Although providing greater than 80% selectivity for monoalkyl ether, the metallosilicate catalysts foul quickly resulting in short in-service times, low monoalkyl ether yield and the need for repeated catalyst regeneration steps. Washing catalysts during a catalyst regeneration process has been attempted. For example, regeneration of specific metallosilicate catalysts by washing the catalyst in ethanol followed by drying at 150° C. has been found to be ineffective in restoring catalytic activity.

Accordingly, it would be surprising to discover a solvent wash regeneration process that regenerates metallosilicate catalyst monoalkyl ether production rates and selectivity comparable to a fresh metallosilicate catalyst.

SUMMARY

The present invention offers a solution to providing a solvent wash regeneration process that regenerates a metallosilicate catalyst monoalkyl ether production rates and selectivity comparable to a fresh metallosilicate catalyst.

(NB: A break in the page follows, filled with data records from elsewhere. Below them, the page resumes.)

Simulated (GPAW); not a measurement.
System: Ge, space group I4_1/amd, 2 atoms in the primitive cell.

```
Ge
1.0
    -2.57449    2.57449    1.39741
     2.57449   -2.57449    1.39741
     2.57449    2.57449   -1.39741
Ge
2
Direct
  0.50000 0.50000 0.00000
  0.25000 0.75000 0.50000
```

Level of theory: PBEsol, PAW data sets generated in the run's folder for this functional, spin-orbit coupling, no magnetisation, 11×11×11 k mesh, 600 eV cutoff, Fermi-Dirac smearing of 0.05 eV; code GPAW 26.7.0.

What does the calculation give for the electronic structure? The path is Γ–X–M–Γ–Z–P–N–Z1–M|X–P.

The present invention is a result of discovering that washing a metallosilicate catalyst having a silica to alumina ratio of from 5 to 1500 in a solvent having a Water Solubility of 1 gram (g) or greater per 100 g of water during a regeneration process followed by heating the catalyst to a temperature from 125° C. to 300° C. for a time period of 0.5 hours to 5 hours unexpectedly provides a catalyst with a monoalkyl ether production rate and selectivity comparable to a fresh catalyst. Such a result is surprising in that heating the washed catalyst to the boiling point of the wash solvent for an extended period of time has been found to be insufficient to restore catalytic activity, but rather the catalyst must be heated in excess of the boiling point to restore catalytic activity. Further, the restoration of catalytic activity is surprising in view of the failure of the prior art to regenerate catalysts using similar solvent wash techniques.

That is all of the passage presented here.